Reputation: 940
I would like to know if D-Bus guarantees message delivery when used directly through the low level C API call dbus_connection_send_with_reply
?
More specifically, does it guarantee that a single instance of a messages is delivered to the destination or if it fails that an error reply is returned?
I understand that the receiving application may not issue a reply to a method in which case D-Bus will return an error after a timeout. However, are all other potential failures covered by the D-Bus protocol?
Upvotes: 4
Views: 1042
Reputation: 56
tl;dr:
Delivery can never be guaranteed. However, even if the message is not delivered, you can expect an error reply to say so.
If you use DBUS_TIMEOUT_INFINITE
, you might wait forever for a reply. If the function call returns FALSE
, there will be no reply. Otherwise, you will get exactly one.
I am an upstream maintainer of D-Bus, the message passing protocol specification, and dbus, the reference implementation of D-Bus.
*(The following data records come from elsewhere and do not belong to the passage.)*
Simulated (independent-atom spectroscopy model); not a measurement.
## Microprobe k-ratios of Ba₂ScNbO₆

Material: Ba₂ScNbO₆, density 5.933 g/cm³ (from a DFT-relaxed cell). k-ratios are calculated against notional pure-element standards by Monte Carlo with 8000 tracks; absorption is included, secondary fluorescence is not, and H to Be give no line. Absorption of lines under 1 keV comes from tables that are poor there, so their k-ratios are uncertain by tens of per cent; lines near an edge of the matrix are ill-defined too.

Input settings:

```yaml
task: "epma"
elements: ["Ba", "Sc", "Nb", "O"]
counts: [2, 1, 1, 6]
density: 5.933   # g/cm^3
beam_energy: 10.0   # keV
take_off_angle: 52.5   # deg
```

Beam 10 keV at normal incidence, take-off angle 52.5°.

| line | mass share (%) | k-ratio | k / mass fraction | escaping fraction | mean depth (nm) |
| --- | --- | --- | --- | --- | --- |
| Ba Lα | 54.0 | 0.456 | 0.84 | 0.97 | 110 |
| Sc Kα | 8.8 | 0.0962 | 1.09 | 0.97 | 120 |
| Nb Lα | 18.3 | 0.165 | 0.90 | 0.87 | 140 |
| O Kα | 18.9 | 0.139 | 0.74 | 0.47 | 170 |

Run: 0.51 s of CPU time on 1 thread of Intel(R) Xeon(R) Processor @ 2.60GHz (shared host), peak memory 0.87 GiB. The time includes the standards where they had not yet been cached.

Terminology: your process calling dbus_connection_send_with_reply()
is the client, the process that is expected to reply is the service. Normally there would be a dbus-daemon
in between, although connecting directly to a service is possible in specialized situations (if you are doing this, then you should already know you are doing so).
In general, the API guarantee is that if dbus_connection_send_with_reply()
succeeds (returns TRUE
), you will see exactly one reply, which can either be a successful return (only if the message was delivered) or an error (which can happen whether the message was delivered or not). If it fails due to out-of-memory or other pathological conditions (returns FALSE
), you will see exactly no replies. The implementation goes to considerable lengths to ensure this.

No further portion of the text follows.